PASCAGOULA, Miss. (Sept. 2016) USS John Finn (DDG 113), the first Arleigh Burke restart ship, conducts Alpha Trials in the Gulf of Mexico. (U.S. Navy photo, courtesy of Huntington Ingalls Industries)
The Arleigh Burke (DDG 51) class guided missile destroyers provide a wide range of warfighting capabilities in multi-threat air, surface and subsurface environments. These ships respond to Low Intensity Conflict/Coastal and Littoral Offshore Warfare (LIC/CALOW) scenarios as well as open-ocean conflict independently or as units of Carrier Strike Groups (CSG), Expeditionary Strike Groups (ESG), and Missile Defense Action Groups. Named after famed World War II Officer and former Chief of Naval Operations, Admiral Arleigh Burke, this class provides outstanding combat capability and survivability characteristics while considering procurement and life cycle support costs. 

Arleigh Burke class destroyers are equipped with the Navy’s Aegis Weapon System, the world’s foremost integrated naval weapon system. When integrated with the Aegis Combat System, the Cooperative Engagement Capability (CEC) will permit groups of ships and aircraft to link their radars to provide a composite picture of the battle space, effectively increasing the theater space. The capability is designed to provide the Navy with a 21st century fighting edge.

Like most modern U.S. Navy surface combatants, the Arleigh Burke class utilizes gas turbine propulsion. Employing four General Electric LM 2500 gas turbine engines to produce 100,000 total shaft horsepower via a dual shaft design, these ships are capable of achieving 30-plus knot speeds in open seas.
BATH, Maine (Oct. 2016) USS Rafael Peralta(DDG 115), the second Arleigh Burke restart ship, sails down the Kennebec River for the Atlantic Ocean to conduct Alpha Trials. (U.S. Navy photo, courtesy of General Dynamics Bath Iron Works)

The Arleigh Burke class employs all-steel construction and comprises four separate variants or "Flights." DDG 51-71 represent the original design and are designated as Flight I ships; DDG 72-78 are Flight II ships; DDGs 79-115 are Flight IIA ships in service, and will continue through DDGs 124 and 127; The Flight III baseline will begin with DDGs 125-126, and continue with DDGs 128 and follow. The first Flight III ship contract (DDG 125) was awarded to Huntington Ingalls Industries (HII) on June 27, 2017. General Dynamics Bath Iron Works (BIW) was awarded the next Flight III ship contract (DDG 126) on September 28, 2017. The DDG 51 Flight III upgrade is centered on the AMDR/SPY-6(V)1 Air and Missile Defense radar system that provides vastly increased capability over DDG 51 Flight IIA ships. The AMDR enables Flight III ships to simultaneously perform Anti-Air Warfare (AAW) and Ballistic Missile Defense (BMD), which satisfies the Navy’s critical need for an enhanced surface combatant Integrated Air and Missile Defense (IAMD) capability.

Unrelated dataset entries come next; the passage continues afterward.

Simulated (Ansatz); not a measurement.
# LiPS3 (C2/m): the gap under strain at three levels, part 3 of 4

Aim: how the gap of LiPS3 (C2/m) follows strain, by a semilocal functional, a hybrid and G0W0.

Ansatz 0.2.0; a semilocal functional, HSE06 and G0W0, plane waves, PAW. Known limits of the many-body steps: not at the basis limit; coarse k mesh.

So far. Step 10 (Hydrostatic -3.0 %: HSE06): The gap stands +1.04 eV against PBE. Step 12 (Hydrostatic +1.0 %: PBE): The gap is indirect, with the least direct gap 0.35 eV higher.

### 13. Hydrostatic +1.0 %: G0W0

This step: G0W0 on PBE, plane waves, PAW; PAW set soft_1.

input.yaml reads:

Sixty five DDG 51 class ships have been delivered to the fleet (DDG 51 - 115). As of January 2018, an additional twelve ships are under contract with shipbuilders HII or BIW. Of these twelve ships, eight are currently under construction.

A DDG modernization program is also underway for in-service ships, which commenced with the USS Arleigh Burke (DDG 51) in mid-2010, to provide comprehensive mid-life upgrades that will ensure Arleigh Burke class ships maintain mission relevance.